It makes me sad to think that I can't share it with her - mostly because I'd like to be on the beach with a nice cold one too - but then I got to thinking:
Surely, all the 'begin-a-new-decade' birthdays are important aren't they?
And I was there for those!
Like on her 2oth birthday, when I was about 9 months old, and I'm sure I gave her a GREAT day of crying, shitting, not eating my food and not sleeping. Sounds like a great party to enter your 20s into.
Ok, ok, well I can't be blamed for not helping it be special as I was too little and I suppose, me just BEING THERE made it all the more special right?
So, I was also there for her 30th, all of 10 years old myself, surely not bossy or obnoxious AT ALL. Oh yes, I remember the best part. I asked if my little friend could stay for dinner. On. Her. Family. Birthday.
And so all the family pictures we have of that day includes me, my father, my siblings and a girl by the name of C, who I don't even speak to now and who probably pressured me into asking just so she could have some cake.
Wow, even better. Entering her 30s with my stupid little friend drooling all over the cake. Nice work A.
Ok, I thought, well, 40 must have been better! I mean, I was 20 by then, in first year university, the classic "I'm-independent-know-it-all-stage", staying in residence and studying on her dime and I'm sure...not..bossy...or..obnoxious.....at...all..
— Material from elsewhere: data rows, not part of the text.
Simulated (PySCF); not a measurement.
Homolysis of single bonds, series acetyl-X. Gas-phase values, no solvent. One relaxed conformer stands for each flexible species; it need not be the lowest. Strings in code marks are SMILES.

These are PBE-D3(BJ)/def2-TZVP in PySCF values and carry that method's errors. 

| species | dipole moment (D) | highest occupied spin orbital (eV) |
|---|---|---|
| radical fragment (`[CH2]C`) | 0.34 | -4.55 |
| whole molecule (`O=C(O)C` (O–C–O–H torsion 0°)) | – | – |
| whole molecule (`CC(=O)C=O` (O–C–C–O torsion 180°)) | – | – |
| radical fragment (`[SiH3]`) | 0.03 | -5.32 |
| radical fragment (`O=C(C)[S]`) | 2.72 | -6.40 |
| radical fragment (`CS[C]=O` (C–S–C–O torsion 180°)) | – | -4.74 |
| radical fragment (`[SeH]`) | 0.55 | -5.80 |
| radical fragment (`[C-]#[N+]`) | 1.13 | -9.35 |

And so, for her 50th birthday, even though I'm not on that beach sipping G&Ts or whatever the bartender's serving, I at least know she's enjoying herself. And that I can remember her years into the 50s had a great start.
And if I have the chance to be there with her when she turns 60, I'm pretty sure I'll find someway to make it as memorable as I have in the past....
Happy Birthday Mom. Love you. Miss you. Hugs across many oceans.